Marcia and Edson Suzuki are Brazilian missionaries working under the umbrella of YWAM for over 30 years. They are both trained Bible translators and have worked and lived with one of the most remote and isolated tribes in the Amazon for over twenty years.
They have also pioneered the fight for the rights of indigenous children in risk of infanticide for cultural reasons. It all started after they adopted Hakani, a disabled girl from the Suruwaha tribe who escaped being buried alive. Her brother didn't survive though - he was buried alive when he was 5 because he was developmentally disabled.
After finding out that child killing was still common among over 20 tribes in the Amazon, the couple led a 5-year national campaign to raise awareness about the issue. They also started an NGO to offer sanctuary for families that were forced to flee the tribe to protect the life of their children. Many were saved, a lot of awareness was raised, and the laws in Brazil have changed to protect Indigenous children.

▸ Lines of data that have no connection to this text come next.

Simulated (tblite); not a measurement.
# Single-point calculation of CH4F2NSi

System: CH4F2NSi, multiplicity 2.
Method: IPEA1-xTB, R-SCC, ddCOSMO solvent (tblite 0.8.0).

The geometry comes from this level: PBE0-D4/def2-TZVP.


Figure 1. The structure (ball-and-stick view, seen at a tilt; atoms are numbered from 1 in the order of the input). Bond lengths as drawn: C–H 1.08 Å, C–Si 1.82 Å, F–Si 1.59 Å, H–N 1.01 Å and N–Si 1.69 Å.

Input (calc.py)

Marcia and Suzuki hold a Masters Degree in Linguistics and speak several languages. Marcia was recently appointed to serve as the International Dean of the College of Applied Linguistics & Languages of UofN (YWAM's University), and Edson serves on the training committee. They currently live with their daughter Hakani at the Navajo reservation in Arizona, where they work as linguistics advisors for the Navajo language teachers in a language preservation program.